Proving that $A_n$ is the only proper nontrivial normal subgroup of $S_n$, $n\geq 5$

Question

There is a famous Theorem telling that:

For $n≥5$, $A_n$ is the only proper nontrivial normal subgroup of $S_n$.

For the proof, we firstly start with assuming a subgroup of $S_n$ which $1≠N⊲S_n$. We proceed until at the last part of proof's body, we assume $N∩A_n=\{1\}$. This assumption should be meet a contradiction with normality of $N$ in $S_n$. There; we get $N=\{1,\pi $} in which $\pi$ is an odd permutation of order $2$. Now for meeting desire inconsistency, I have two approaches:

(a) Since every normal subgroup, having two elements, lies in the center of $G$ so, our $N⊆ Z(S_n)=\{1\}$ for $n≥5$ and then $N=\{1\}$.

(b) Clearly, $1≠N$ acting on set $\Omega=\{1,2,...,n\}$ is intransitive wherein $|\Omega|≥5$ and according to the following Proposition $S_n$ would be imprimitive.

Proposition 7.1: If the transitive group $G$ contains an intransitive normal subgroup different from $1$, then $G$ is imprimitive (Finite Permutation Groups by H.Wielandt).
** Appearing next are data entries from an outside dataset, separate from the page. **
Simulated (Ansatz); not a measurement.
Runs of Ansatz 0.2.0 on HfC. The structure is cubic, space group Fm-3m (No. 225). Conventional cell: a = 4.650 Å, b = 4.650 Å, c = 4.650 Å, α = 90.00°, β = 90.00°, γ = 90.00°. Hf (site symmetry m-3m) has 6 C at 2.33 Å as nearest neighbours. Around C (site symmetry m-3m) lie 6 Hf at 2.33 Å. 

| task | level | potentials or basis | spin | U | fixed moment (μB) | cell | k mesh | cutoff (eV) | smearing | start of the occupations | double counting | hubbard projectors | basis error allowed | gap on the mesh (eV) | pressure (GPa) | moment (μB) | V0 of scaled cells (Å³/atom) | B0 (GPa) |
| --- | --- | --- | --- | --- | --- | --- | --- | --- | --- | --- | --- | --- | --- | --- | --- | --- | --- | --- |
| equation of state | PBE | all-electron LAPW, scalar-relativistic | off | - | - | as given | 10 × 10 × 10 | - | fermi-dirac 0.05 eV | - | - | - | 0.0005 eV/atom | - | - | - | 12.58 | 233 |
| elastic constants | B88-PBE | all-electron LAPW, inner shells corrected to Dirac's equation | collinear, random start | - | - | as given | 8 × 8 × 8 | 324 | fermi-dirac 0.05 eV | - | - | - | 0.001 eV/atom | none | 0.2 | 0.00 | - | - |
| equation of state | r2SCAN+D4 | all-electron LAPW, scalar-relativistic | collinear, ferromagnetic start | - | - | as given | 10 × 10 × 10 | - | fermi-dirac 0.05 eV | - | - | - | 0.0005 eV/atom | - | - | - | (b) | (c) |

May I ask if the second approach is valid? I am fond of knowing new approach if exists. Thanks.

Answer 1

You are almost there. Try to prove that $Z(S_n)= 1$ for all $n \geq 3$. Then if $N$ is non-trivial and normal, you assume $N \cap A_n = 1$. This implies $N \subseteq Z(S_n)$. Why? Because in general, if $N \unlhd G$ and $N \cap [G,G] = 1$ then $N \subseteq Z(G)$.
We conclude that the normal subgroup $N \cap A_n \neq 1$. At this point I assume that you know that $A_n$ is a simple group for $n \geq 5$. Hence $N \cap A_n = A_n$, so $A_n \subseteq N \subseteq S_n$. Since $index[S_n:A_n] = 2$, it follows that $N=A_n$ or $N=S_n$.